Embarkation in Los Angeles was a nightmare. Everyone thought so, novice and frequent cruiser alike. It took two hours of standing in line to get on the ship, but it was a small price to pay to get aboard.
Our interior stateroom was comfortable and clean. The bed was set up as a queen rather than two singles, but our stewards reset it while we were at dinner. Once we unpacked, there was plenty of room. This cabin had the largest cruise-ship shower I've ever been in, and it had as much hot water as I could use.
We dined entirely in the "free" dining rooms, including the Summer Palace, Indigo, and Blue Lagoon. The food was very good, and the service was excellent. We ate fairly early, so we never had to wait, but there was often a short line for the Summer Palace when we left. We also frequented the champagne bar to listen to the piano player, who was very good. I'd recommend the bellini.
Most evenings I went to Star Bar for their two-for-one Svedka vodka special. Pia Amanda, Star Bar's excellent bartender, is an perfect example of the friendliness of NCL staff. She remembered my name after the first night, what I drank, and how many I drank! I'll remember Pia for a long time. The Pearl hosted an event for LGBT passengers almost every night, and these were well attended. No NCL staff attended, but it's nice that they actually thought to include us on the schedule.

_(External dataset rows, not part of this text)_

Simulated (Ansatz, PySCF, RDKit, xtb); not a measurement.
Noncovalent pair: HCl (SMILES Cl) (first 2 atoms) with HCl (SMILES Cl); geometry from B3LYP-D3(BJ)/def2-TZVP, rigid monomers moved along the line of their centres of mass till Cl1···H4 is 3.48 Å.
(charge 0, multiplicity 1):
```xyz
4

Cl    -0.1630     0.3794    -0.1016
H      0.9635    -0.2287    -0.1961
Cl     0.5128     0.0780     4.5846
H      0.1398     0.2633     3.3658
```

The entertainment was fun. The Pearl Production Company put together two nights of Vegas-like dance numbers. Oh What A Night was a four-man singing act similar to Jersey Boys, and they were just as popular. Second City Comedy was more cerebral than bust-out-laughing funny, but I enjoyed them. And the jugglers of Sharkbait were suprisingly entertaining.
The shore excursions ran the gammut. The San Francisco city tour and dim sum lunch was a 6-hour value for the money. Tea at the Empress in Victoria was an elegant experience that exceeded expectations. However, the tour in Nanaimo, which included a visit to a rural art gallery/garden and cranberry farm was a disappointment. Nanaimo looked like a very nice town, but there was no excursion focusing on the town.
The ship-board experience was comfortable and fun. The ship was essentially full, but it never felt crowded. I met lots of new friends in my two hours a day in the hot tub. Mom and I only shared a table once, but we struck up many conversations with folks and neighboring tables. And all the folks who hung out in Star Bar, gay and straight, were super friendly. A middle-aged mom from Nanaimo talked me into going down the water slide. I went down head first, and it was a blast.
I really wanted to do a Carribean itinerary so I could get some sun, but this was my 70-year-old mom's first cruise and she wanted to stay close to home. This was also my first non-RSVP Vacations cruise, and I expected it to be a lot less fun. Thankfully, I can say I had a blast, I met a lot of nice people, and I'd do the whole cruise all over again.